British Library to mass-digitize its manuscripts?

Tiny snippets, these, but here I found a report on a conference in February, which included the chance remark:

Will this community thrive? Ronald Milne of the British Library told me he was amazed at how web-active the papyrologist community is. Incidentally, Juan Garcés presented this work excitingly within the context of a recent decision by the British Library to mass-digitise its entire collection of pre-1600 manuscripts.

Meanwhile here is a conference due to happen in July 2009.  Among the papers to be delivered is:

Juan Garcés, Codex Sinaiticus and the mass-digitisation of Greek manuscripts at the British Library.

Hum.  If the British Library is really to digitise all of its manuscripts, that could only be a good thing; indeed a very good thing.  But the devil is in the detail.  I will see if I can find out more about this.  Who is Juan Garces, I wonder?  A search reveals this:

Juan Garcés is Project Manager of the Greek Manuscripts Digitisation Projects at the British Library, where he is currently managing both the Codex Sinaiticus Project (http://www.codexsinaiticus.org) and the Greek Manuscripts Digitisation Project. After studying theology in Giessen and Marburg, Germany, he received a doctorate in Biblical Studies from the University of Stellenbosch, South Africa, in 2003.

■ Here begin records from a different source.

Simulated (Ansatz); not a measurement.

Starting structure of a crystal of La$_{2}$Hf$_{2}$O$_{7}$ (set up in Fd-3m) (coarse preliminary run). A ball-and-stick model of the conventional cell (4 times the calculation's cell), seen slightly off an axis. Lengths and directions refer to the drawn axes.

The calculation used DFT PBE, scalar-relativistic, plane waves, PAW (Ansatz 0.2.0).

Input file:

He has since gained experience in the field of Digital Humanities as analyst, consultant, and adviser on digitally-based research projects, particular in the field of Greek texts. Before coming to the British Library, he was employed at the Centre for Computing in the Humanities, King’s College London, which recently awarded him an MA in Digital Humanities. He is one of the founding members of the Digital Classicist (http://www.digitalclassicist.org/), the organiser of the Open Source Critical Editions workshop, and co-author of the forthcoming article ‘Open Source Critical Editions: a Rationale’ (in: Text Editing, Print, and the Digital World, eds. Marilyn Deegan and Kathryn Sutherland, Ashgate Press, 2009).

Frankly this sounds pretty good.   A man with a background in Open Source, and digitisation.

My only worry … the BL has a history of creating digital items which it then sells access to, instead of making available to the general public.  It would be a tragedy if such a potentially useful project was prostituted in that way.